Mongolia releases official price guidance for new $650mn bond offering

By bne IntelliNews October 26, 2017

The government of Mongolia on October 26 officially launched a $650mn bond offering by releasing its price guidance. The five and a half year bond is expected to price at around 6.125%, as announced by joint bookrunners Credit Suisse, Deutsche Bank and J.P. Morgan.

The anticipated yield is roughly at the same level that the yields of Mongolia’s existing dollar bonds due in 2022 and 2024 are trading at. Mongolia’s government has also announced plans to buy back $500mn of its dollar and yuan-denominated bonds due in 2018, which means the country will have no major foreign debt maturities due until 2021.

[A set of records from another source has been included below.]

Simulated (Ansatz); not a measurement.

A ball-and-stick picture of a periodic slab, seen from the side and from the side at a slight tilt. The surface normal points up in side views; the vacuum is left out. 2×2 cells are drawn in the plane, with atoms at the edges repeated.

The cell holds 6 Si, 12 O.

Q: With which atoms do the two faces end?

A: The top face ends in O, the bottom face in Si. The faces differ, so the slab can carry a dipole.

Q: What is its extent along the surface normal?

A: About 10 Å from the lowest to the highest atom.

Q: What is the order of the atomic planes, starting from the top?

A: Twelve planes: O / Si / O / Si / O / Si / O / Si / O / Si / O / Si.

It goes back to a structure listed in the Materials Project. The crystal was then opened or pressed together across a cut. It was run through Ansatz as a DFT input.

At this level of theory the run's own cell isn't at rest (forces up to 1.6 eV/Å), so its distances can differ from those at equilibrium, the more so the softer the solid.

Part of the proceeds from the new bond issuance will be used to back a tender offer for the aforementioned bonds. It will also come as welcome assistance to the country as Mongolia is recovering from its economic crisis in 2016 caused by a commodity prices slump.

The issuance will mark the second time in 2017 that Mongolia has visited the offshore dollar bond market - the country raised $600mn from an 8.75% seven-year “Khuraldai bond” sale in March. Junk-rated bonds issued by sovereigns have been performing well on credit markets this year with Mongolian bonds securing double-digit returns to investors.

Credit Suisse, Deutsche Bank and J.P. Morgan will be the joint lead managers and bookrunners for both the bond buyback tender offer and the planned bond sale.

Despite warnings from credit agencies about the vulnerability of “frontier markets” to rising global interests rates, investors have shown a willingness to fund governments with lower credit ratings borrowing in foreign currencies this year.

A boom in FDI helped Mongolia rack up astronomical GDP growth of 17.5% back in 2011. Since then, the economy has been on a downwards trajectory - it grew by only 1% in 2016, down from the 2.3% seen in 2015.

Mongolia’s economy grew by 5.3% y/y in the first half of 2017. The recovery was largely down to soaring coal exports driven by newfound demand for Mongolian coal in China - which can no longer buy North Korean coal due to sanctions - as well as the $5.5bn bailout agreement led by the International Monetary Fund (IMF).

Under the bailout deal, Mongolia now finds itself receiving support from a number of sources including the IMF, the World Bank, the Asian Development Bank and the International Investment Bank.